In a paper published in the journal PLOS ONE, researchers investigated the impact of different factor screening methods (FSMs) on predictive modeling accuracy. Using 2014 landslide data from Jingdong County, they created a database of 136 landslides and 11 factors.
The researchers employed various FSMs and utilized a random forest (RF) model for landslide susceptibility mapping (LSM). The study revealed that FSMs significantly improved model accuracy, with the Information Gain Ratio (IGR) and RF, called the IGR_RF model, performing the best. The factor weighting analysis (FWA) also identified the normalized difference vegetation index (NDVI), elevation, and aspect as the most influential factors in landslide prediction, providing valuable insights for future LSM.
Background
Landslides are a common geological threat in mountainous regions. Jingdong County in Yunnan Province, China, is particularly susceptible due to its location near the collision zone of the Indian Ocean and Eurasian plates. Historical landslides have caused significant human and economic losses. Preventing and reducing landslide hazards is a priority for local authorities.

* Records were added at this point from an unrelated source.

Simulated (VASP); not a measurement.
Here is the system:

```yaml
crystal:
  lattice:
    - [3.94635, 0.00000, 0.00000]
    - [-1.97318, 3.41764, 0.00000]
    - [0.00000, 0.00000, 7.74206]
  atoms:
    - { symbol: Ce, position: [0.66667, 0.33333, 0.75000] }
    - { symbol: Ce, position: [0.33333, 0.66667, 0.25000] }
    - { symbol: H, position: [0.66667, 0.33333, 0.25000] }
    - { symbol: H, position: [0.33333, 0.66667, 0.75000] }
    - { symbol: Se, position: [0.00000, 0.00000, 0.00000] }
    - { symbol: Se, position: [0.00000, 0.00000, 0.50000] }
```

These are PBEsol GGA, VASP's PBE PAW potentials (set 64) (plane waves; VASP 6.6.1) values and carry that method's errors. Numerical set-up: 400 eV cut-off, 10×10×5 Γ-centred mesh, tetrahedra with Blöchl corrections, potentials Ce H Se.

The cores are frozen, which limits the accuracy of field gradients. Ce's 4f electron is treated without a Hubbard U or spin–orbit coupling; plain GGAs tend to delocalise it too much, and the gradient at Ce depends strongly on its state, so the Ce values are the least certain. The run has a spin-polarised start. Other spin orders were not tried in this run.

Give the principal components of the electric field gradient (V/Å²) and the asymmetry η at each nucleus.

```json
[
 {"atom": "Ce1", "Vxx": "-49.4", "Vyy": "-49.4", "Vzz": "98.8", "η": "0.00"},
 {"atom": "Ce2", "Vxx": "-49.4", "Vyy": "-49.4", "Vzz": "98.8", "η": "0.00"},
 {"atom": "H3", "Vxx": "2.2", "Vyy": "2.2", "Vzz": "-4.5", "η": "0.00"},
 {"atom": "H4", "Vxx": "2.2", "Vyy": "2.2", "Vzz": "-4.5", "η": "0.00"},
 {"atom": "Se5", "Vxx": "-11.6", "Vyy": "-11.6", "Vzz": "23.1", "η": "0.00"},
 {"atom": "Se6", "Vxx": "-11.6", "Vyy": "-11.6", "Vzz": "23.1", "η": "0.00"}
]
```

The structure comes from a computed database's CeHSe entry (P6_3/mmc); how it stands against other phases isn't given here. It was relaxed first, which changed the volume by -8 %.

LSM is vital for assessing landslide risks. With the advent of data mining and machine learning, models like random forests have gained popularity for LSM due to their predictive capabilities. However, various factors can affect model accuracy, including factor screening, sample selection, and model optimization. Factor screening, in particular, plays a critical role in data preparation and requires careful consideration.
Factor screening is a crucial step in LSM. This step involves selecting the most relevant input factors to enhance the model's performance. Researchers have used various methods for factor screening, each with its approach and advantages. Some standard FSMs include the multicollinearity test (MT), Pearson correlation coefficient (PCC), GeoDetector (GD), IGR, recursive feature elimination, rough set, frequency ratio, and deterministic coefficient. However, the choice of factor screening method can significantly impact the final model's accuracy and efficiency. Exploring and comparing these methods is essential to determine which is most beneficial for improving predictive performance in LSM.
Methods
The researchers based their study on the slope unit as the fundamental evaluation unit and structured their research methodology into several key stages. Initially, data related to historical landslides and relevant factors in Jingdong County underwent preprocessing. Non-landslide points were selected at a 1:1 ratio, guided by the available landslide point data. They created a landslide database and partitioned it into training and test datasets using a 7:3 ratio. Subsequently, the training data were subjected to four distinct FSMs to determine the most suitable factors for the subsequent modeling. Lastly, they introduced the selected factor sets into an RF model for LSM and meticulously analyzed the results.
Factor Screening Methods
The study utilized various factor screening methods, each characterized by its unique attributes, to enhance the prediction accuracy of the RF model. The selected methods included the IGR, GD, PCC, and MT. Categorized into two groups based on the type of factor data necessitated: reclassified and original (normalized) factors. IGR and GD used reclassified factor data, while PCC and MT operated with original (normalized) factors.
- IGR measures the importance of a factor in predicting landslide susceptibility, with higher IGR values indicating greater significance. The calculation process involves the consideration of the dataset's information gain and empirical entropy.
- GD is a statistical method to identify spatial differentiation and its influencing factors. In this context, it calculated the q value to measure the explanatory power of each factor on landslide spatial patterns.
- PCC assesses the degree of correlation between two factors. A high absolute PCC value indicates a strong correlation between the factors.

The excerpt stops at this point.